Every hash function with more inputs than outputs will necessarily have collisions. Consider a hash function such as SHA256 that produces 256 bits of output from an arbitrarily large input. Since it must generate one of 2²⁵⁶ outputs for each member of a much larger set of inputs, the pigeonhole principle guarantees that some inputs will hash to the same output. Collision resistance doesn't mean that no collisions exist; simply that they are hard to find.
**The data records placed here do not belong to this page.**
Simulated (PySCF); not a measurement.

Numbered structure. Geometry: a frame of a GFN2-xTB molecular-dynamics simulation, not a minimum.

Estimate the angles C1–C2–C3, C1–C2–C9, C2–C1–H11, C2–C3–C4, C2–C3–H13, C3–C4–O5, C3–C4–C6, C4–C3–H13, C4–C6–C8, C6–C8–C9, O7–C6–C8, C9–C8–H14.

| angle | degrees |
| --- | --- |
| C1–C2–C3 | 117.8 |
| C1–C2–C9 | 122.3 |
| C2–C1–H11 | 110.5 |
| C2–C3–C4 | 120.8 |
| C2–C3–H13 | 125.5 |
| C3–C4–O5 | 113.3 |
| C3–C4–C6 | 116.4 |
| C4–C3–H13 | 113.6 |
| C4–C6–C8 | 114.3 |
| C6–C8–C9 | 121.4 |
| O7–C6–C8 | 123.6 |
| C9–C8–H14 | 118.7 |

The birthday "paradox" places an upper bound on collision resistance: if a hash function produces N bits of output, an attacker can find a collision (on average) by performing "only" 2^{N / 2} hash operations until two outputs happen to match. If there is an easier method than this brute force attack, it is typically considered a flaw in the hash function.

Cryptographic hash functions in general use today are designed to be collision resistant, but none is absolutely so. MD5 and SHA-1 in particular both have published techniques simpler than brute force for finding collisions.

Collision resistance is desirable for several reasons.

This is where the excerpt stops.